Happiness leads to success, not vice versa.
Rupert is chasing “Likes” to become happier.

It is no coincidence that appreciative goal setting turns out to be the last chapter. First, we will find the right fit and apply those skills to increase our happiness levels before we set and achieve our worldly goals. Instead of making a mistake by expecting to find happiness when we become rich and famous, we can learn to recognize and feel grateful for what we already have. Gratitude is fertile soil for happiness and subsequent success.

Gratitude turns what you have into enough.

Hopefully, previous lessons in the chapter Space have helped us remove distractions from our lives and see what is important—health, relationships, experiences, and purpose. This clarity will make it easier to practice gratitude.

The man is the richest whose pleasures are the cheapest.

— Henry David Thoreau


Here are some benefits of gratitude:

  • Improved mental health
  • Improved physical health
  • Improved performance
  • Higher income
Happy people are grateful for things unhappy people take for granted.

Action steps

Here is how you grow your gratitude muscle:

  1. Settle in a comfortable place. Ideally, settle in your bed before falling asleep. Time and place do not matter if you are intentional and persistent.
  2. Find one reason to be grateful. Choose something you would typically take for granted. It can be something general, or it can be an event from that day.
  3. Allow yourself to feel gratitude. Remember you deserve to feel pleasurable emotions and that your happiness does not cost anyone else's happiness.
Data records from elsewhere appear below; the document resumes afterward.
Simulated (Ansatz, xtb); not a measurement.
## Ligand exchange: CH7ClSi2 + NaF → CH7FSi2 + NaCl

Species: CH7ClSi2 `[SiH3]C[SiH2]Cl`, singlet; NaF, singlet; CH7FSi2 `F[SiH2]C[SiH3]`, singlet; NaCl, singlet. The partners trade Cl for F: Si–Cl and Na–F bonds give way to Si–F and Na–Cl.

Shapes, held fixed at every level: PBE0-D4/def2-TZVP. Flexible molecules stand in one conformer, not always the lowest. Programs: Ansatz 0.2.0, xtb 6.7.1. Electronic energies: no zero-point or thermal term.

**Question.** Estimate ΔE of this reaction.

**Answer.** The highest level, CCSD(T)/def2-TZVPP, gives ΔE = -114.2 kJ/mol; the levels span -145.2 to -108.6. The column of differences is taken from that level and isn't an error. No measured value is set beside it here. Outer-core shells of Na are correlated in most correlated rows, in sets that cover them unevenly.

You can also practice gratitude with your loved ones. Share your reasons for gratitude with them. However, try to avoid being too serious or too descriptive. Remember from the last lesson that talking about positive experiences can diminish their intensity.

Your neighbor's grass may be greener, but one can always find something to be grateful for, such as a roof, clothing, and clean water. Today, you can feel thankful for learning a skill that will profoundly transform your life.

Rupert appreciates things he would usually take for granted.

Pleasurable emotions

We recently learned that suppressing our painful emotions only increases their intensity. However, this "strategy" cannot be used to intensify our pleasurable emotions. We cannot pressure-steam them and expect to reach sudden nirvana upon release. Yet, people often suppress pleasure. They may believe they are not worthy of happiness or that feeling good comes at others' expense. Neither of these are rational nor true. Among all pleasurable emotions, gratitude may be the strongest. Watch out for any resistance toward this emotion.

Thousands of candles can be lighted from a single candle, and the life of the candle will not be shortened. Happiness never decreases by being shared.

— Buddha
Rupert is trying to understand the ancient wisdom.

By only chasing money, recognition, and fame, we may well become beggars in a Ferrari. By focusing on our happiness instead, our desired success will come as a result.

Boost your attitude by ending your day with gratitude.

Now or never

For the next two weeks, before you fall asleep, find one reason you can feel grateful and allow yourself to feel it with your whole body and mind. Create a daily reminder.